What drones can teach us about volcanic eruptions

An arial shot of the erupting Poás volcano, taken by drone
The Poás volcano as it erupts, taken by drone. Photo: Maarten J de Moor / OVISCORI

NEW ORLEANS — The Poás volcano in Costa Rica erupted suddenly and violently in late April, hurling chunks of rock into the air, destroying a nearby observation platform and wrecking a single piece of monitoring equipment: a sensor recording gas concentrations in the bottom of the crater. Since it’s not a good idea to walk into the heart of an erupting volcano, Maarten J de Moor, a volcanologist at OVISCORI in Costa Rica, sent in a drone.
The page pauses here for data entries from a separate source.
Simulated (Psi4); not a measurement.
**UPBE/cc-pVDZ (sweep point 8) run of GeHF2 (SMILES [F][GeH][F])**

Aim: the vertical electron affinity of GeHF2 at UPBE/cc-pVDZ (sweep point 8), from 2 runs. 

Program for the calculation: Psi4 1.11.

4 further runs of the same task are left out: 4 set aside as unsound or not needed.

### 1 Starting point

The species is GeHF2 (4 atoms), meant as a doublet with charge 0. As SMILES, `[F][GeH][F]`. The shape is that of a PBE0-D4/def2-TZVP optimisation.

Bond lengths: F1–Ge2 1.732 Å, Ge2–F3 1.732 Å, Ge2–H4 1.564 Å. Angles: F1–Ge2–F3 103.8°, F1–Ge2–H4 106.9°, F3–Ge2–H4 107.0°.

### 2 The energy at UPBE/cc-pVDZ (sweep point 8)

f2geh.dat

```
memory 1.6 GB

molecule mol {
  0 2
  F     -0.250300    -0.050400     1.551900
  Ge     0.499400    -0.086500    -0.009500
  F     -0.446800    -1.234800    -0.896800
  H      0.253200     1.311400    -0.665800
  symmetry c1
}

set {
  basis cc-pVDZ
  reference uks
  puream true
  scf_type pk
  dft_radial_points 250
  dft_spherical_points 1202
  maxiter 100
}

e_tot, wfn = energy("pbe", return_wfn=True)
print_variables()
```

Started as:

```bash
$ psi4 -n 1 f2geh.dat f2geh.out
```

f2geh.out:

Why it matters: de Moor’s drone (and his destroyed sensor) recorded changes in gas concentrations before the eruption, which he presented at the fall meeting of the American Geophysical Union. Such changes can signal if, and when, a volcano might erupt, and may even indicate how large the eruption will be. “If we can measure the gas compositions during eruptions, we can learn about those eruption processes,” says de Moor.

There are several different ways to monitor a volcano, including:

The old-fashioned way, where you dress head-to-toe in protective gear and gather fumes from a vent with a test-tube.

  • Pros: More tests can be run in the lab than can be run by an instrument.
  • Cons: It’s slow and can take months to do. And, although you can learn a lot about the volcano, real-time data is necessary to learn more about eruptions.

With a permanent sensor, like the MultiGAS sensor de Moor used.

  • Pros: Real-time monitoring of the volcano, from the volcanic crater itself.
  • Cons: These sensors can only measure the fluctuations of a few gases — so they're good for monitoring, but more detailed lab assessments are still necessary.

With a sensor (in de Moor's case, a miniature MultiGAS) attached to a drone.

  • Pros: You can fly into an active volcano after the eruption begins and get a birds-eye view with a camera.
  • Cons: Drones can only fly for so long on one battery charge, so monitoring isn't constant. Also, volcanos aren't very hospitable environments. de Moor estmates he can get about 20 flights out of a drone before it's destroyed — he lost one studying a different volcano already.

Yes, but gas sensors aren’t the only thing you can attach to a drone, and inactive volcanoes are also worth monitoring. That's why Einat Lev trekked for days to a remote Chilean volcano (accompanied by an entourage of horses and grad students), hauling batteries, an electric generator and a drone.

What she did: Lev, a volcanologist at Columbia University, uses the unmanned vehicles to scan the topography of cooled lava flows. Although you can get some idea of lava flow structure by looking at satellite images, the level of detail provided by drone can't be matched. By measuring the rocky dips and ridges, she can infer how fast the lava was moving, how hot it was, how liquid or solid it was. Lev also presented her findings at the meeting.

Why she did it: If we learn how a volcano erupted in the past, we might better understand how the same — or a different — volcano might erupt under similar circumstances.

A bonus: Drones might seem expensive, but it costs way more to do this sort of research from a helicopter.